There are parenthesis, (), and there are brackets, . These are used the same way in mathematics*, but usually parenthesis are used first, and then when there are too many parenthesis groups, brackets are used to group those together - but for the most part, parenthesis and brackets are the same tool.
To answer your student's question, why can we "forget" the bracket? That is a wonderful way to put it, we can forget the parenthesis because [in the example you gave] they are meaningless mathematically. Something to bring up with your students to start things off -
Parenthesis (or brackets) are used two different ways in mathematics:
1) to visually (but arbitrarily) separate a group of symbols, so as to make them easier to see, read, and think about... kind of like saying, "hey, you really should group these together in your thinking, but you don't have to."
2) to dictate order of operation, so that there is no ambiguity as to what to do first, second, ..., last.
Your example is the number one category, so the parenthesis can be "forgotten", ignored, not used at all, it is all the same, but perhaps the mathematician wishes to emphasize the (x + 5), and so they place it in parenthesis to express that group. But without the parenthesis, the expression is the same.

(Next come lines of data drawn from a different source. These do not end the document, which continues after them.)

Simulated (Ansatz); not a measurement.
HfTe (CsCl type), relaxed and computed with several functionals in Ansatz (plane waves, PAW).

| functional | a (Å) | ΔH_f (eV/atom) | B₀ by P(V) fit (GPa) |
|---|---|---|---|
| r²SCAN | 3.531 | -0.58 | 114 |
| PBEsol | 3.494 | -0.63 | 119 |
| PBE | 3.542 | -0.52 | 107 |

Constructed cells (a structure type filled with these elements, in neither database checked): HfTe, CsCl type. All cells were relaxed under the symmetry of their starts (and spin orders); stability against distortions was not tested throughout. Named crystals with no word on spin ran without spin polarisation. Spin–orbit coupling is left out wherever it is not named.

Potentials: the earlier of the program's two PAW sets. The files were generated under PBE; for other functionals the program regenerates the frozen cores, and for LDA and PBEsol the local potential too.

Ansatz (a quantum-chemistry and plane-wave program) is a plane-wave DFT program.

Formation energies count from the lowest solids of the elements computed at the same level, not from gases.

Regarding example two - consider the following expressions:
a) 2 + 4 * 6 = 48
b) 2 + (4 * 6) = 48
c) (2 + 4) * 6 = 36
For example a, without parenthesis it isn't so clear what to do first, but the order of operations dictates that multiplication occurs first, and then addition, and so the expression is equal to 48. But this is easier to see with example b, and so example b is the typical way to write the expression, even though we can "forget" the parenthesis if we wanted to. However, make sure your student understands that forgetting the parenthesis in example c isn't okay, because with the parenthesis the expression is equal to 36, but without the parenthesis, the expression is equal to 48. This is because the order of operations requires that parenthesis occur before anything else. And so in this way, we can forget the parenthesis for expressions like a and b, where the parenthesis are meaningless in that the expression is computed in the same order of operation as it would have been without parenthesis, but we can not forget the parenthesis when they are dictating the order of operation to use, so that otherwise the parenthesis-less expression would equal something else.
And yes - it is amazing what those kids can get you to think about.
- This isn't true for advanced mathematics.